Number of nearest neighbours used by the Ross estimator. Default: 3.

Value

A list containing information about the optimal lumping:

mutual_information

Ross-estimated mutual information between the lumped covariate and the outcome, in nats.

loss

Mutual information lost by the lumping.

lumping

A list of character vectors, where each vector contains the names of the original levels that have been lumped together.

See also

maximum_mutual_information_nominal_supervised() for the discrete-outcome version.

maximum_mutual_information_ordinal_supervised_continuous() for the ordinal analogue.

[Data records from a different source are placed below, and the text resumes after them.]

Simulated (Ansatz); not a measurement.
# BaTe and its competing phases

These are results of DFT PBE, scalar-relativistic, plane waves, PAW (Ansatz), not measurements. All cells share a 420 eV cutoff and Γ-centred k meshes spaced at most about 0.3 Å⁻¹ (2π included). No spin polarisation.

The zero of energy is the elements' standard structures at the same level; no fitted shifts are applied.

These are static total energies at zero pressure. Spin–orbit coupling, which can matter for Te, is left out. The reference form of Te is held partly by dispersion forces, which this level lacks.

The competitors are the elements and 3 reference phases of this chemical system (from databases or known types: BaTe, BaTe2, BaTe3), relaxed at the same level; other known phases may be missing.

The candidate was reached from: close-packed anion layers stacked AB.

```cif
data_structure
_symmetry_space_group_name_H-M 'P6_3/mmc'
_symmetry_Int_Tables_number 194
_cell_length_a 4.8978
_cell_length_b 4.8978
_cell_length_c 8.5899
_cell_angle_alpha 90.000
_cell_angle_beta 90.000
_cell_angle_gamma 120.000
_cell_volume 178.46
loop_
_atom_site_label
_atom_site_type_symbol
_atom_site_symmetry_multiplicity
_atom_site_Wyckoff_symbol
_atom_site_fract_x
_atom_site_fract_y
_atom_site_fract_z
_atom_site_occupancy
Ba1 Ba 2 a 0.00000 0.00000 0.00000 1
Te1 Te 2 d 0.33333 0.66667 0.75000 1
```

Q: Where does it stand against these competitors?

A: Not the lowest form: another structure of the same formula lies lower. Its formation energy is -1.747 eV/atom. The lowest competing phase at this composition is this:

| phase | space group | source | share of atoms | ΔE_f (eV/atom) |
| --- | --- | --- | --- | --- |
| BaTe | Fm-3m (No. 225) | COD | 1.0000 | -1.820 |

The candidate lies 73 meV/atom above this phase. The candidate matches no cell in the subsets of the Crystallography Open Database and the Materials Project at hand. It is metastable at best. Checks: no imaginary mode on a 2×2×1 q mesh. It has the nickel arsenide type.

lump_nominal_supervised() for a user-friendly wrapper that applies the lumping.

Author

Daan Koning

Examples

set.seed(1)
x <- factor(rep(c("A", "B", "C"), each = 5))
y <- c(rnorm(5, 0), rnorm(5, 0), rnorm(5, 3))
maximum_mutual_information_nominal_supervised_continuous(x, y, threshold = 5)
#> $mutual_information
#> [1] 0.2151883
#> 
#> $loss
#> [1] 4.440892e-16
#> 
#> $lumping
#> $lumping[[1]]
#> [1] "C"
#> 
#> $lumping[[2]]
#> [1] "B"
#> 
#> $lumping[[3]]
#> [1] "A"
#> 
#>